There is a particular kind of afternoon I have become protective of. No phone, a notebook, possibly a pen I have been thinking about for longer than is reasonable. The window is open. Nothing is happening. This is, apparently, the goal.

The case for a less connected life is by now familiar enough to have become its own kind of content, which is one reason I have no interest in making it at length. What I can offer is that certain things have accumulated, over years, as genuinely worth doing, and this page is where I have written them down. If you are reading it on a phone, the irony is noted, and we can proceed.


writing by hand

It takes some time to recover, if the handwriting has been left to its own devices for twenty years. Hemlock & Oak is a reasonable place to start thinking seriously about pens, inks, and paper. For cursive specifically, Consistent Cursive is structured and practical, which is what is needed.
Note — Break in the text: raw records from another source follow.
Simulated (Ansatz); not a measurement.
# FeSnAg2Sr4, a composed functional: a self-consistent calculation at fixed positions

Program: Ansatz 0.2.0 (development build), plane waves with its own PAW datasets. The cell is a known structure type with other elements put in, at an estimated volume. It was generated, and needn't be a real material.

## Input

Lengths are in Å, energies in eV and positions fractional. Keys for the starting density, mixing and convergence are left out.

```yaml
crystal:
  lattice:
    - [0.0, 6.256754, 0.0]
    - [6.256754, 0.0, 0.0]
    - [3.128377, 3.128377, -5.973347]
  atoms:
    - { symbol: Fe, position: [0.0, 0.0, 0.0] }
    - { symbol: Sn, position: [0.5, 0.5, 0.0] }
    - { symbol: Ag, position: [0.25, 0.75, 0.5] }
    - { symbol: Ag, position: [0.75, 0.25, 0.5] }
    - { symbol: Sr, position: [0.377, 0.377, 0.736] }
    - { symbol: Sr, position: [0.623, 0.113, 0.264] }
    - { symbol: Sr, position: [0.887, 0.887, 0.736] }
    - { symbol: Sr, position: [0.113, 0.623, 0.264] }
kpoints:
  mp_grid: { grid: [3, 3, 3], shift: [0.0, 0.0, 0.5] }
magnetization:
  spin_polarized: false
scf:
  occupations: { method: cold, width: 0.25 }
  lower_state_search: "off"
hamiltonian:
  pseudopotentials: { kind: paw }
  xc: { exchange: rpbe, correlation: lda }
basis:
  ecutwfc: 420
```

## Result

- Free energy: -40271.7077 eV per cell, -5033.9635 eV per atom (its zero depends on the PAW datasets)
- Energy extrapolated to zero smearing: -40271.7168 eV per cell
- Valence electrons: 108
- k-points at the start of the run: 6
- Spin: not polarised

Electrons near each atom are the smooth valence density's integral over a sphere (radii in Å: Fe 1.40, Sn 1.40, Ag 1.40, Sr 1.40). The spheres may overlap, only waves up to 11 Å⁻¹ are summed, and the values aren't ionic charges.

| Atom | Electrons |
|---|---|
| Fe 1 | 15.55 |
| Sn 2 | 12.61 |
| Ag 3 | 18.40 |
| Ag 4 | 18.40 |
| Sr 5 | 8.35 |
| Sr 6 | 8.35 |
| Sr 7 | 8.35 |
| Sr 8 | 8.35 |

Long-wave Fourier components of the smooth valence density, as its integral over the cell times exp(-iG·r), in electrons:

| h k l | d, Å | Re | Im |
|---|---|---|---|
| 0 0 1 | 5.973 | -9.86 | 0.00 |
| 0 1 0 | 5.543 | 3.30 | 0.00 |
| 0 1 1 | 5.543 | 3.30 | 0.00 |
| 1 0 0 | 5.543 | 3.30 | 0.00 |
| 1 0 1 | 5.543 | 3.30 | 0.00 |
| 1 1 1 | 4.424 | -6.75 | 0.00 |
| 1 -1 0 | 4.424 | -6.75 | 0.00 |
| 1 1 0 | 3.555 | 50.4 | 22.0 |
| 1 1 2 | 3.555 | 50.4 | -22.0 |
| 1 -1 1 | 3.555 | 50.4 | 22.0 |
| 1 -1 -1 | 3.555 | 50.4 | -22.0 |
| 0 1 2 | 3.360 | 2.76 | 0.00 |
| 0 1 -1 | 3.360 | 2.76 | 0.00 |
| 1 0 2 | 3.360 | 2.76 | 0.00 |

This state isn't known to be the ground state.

There is something in the physical act of writing that slows thought in a way typing does not, and this is not always a disadvantage. A paper journal or planner is also, incidentally, immune to notifications.


leaving the phone alone

Not a detox, which is a word I find faintly embarrassing in this context. Just leaving it in another room for a few hours. The adjustment period is shorter than expected. The more interesting discovery is what the mind reaches for when there is nothing to reach for.


boredom

Genuine boredom has largely gone missing from daily life, and this seems like a loss. The bored mind, given enough time, tends to produce something: an idea, a memory, a decision that has been successfully avoided until now. It is at minimum a more interesting state than being perpetually half-attentive to something else.


getting outside

Spending time outdoors fits somewhere in all of this. I have found that trying to explain why tends to make it sound worse than it is.


books over news

Daily newspapers are engineered to make yesterday feel like an emergency. A history of something that ended five centuries ago is, among other things, a relief from the present tense. If journalism is genuinely wanted, there is something to be said for the kind that ages well. The Economist and The Atlantic are both better in print, partly because print does not send notifications, and partly because finishing a piece before moving on turns out to require some architectural encouragement.

Magazines generally reward a kind of reading that feeds do not. Free Inquiry and Skeptical Inquirer for the questions worth arguing about. Country Life for everything that isn’t.